In more than three decades with “Today,” Mr. Scott traversed the country, delivering the weather on location at county fairs, town parades and quaint byways across America, as well as from NBC’s studios in New York.
A frequent guest on late-night TV, he was a spokesman for a range of charitable causes and a commercial pitchman with wide television exposure — too wide, some critics maintained.
The concerns he endorsed included Howard Johnson Motor Lodges, True Value Hardware, Burger King, Lipton tea, Maxwell House coffee, the American Dairy Association, the Florida Citrus Commission, Diet Coke, USA Today and many others.
“A huckster for all seasons,” The New York Times called him in 1987.

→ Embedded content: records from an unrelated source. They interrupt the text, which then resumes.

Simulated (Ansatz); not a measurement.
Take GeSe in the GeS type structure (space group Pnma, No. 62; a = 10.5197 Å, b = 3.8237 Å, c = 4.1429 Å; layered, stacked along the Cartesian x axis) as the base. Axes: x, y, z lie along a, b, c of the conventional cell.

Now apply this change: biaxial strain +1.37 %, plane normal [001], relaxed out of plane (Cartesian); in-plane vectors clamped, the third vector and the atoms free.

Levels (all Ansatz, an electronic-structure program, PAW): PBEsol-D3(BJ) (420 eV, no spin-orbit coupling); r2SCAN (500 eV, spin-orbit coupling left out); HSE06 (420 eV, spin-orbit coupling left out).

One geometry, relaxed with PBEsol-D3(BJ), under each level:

Mr. Scott’s onscreen persona — by his own account little different from his offscreen persona — divided viewers. Some adored him, inundating him with gifts, which he might display on the air. (Among them, the 1987 article in The Times reported, was “an airplane built out of Diet Coke cans.”)
In January 1989, the country’s new first lady, Barbara Bush, broke ranks from the inaugural parade for her husband, George H.W. Bush, to dart over to Mr. Scott, broadcasting from the sidelines, and plant an impromptu kiss on his cheek.
“I don’t know Willard Scott,” Mrs. Bush explained afterward. “I just love that face.”
Then again, as The Boston Globe reported in 1975, there was this incident, from Mr. Scott’s days at WRC: “He was pushing a shopping cart in a Virginia supermarket recently when a little old lady charged by and smacked him with her umbrella. ‘I can’t stand you,’ she said.”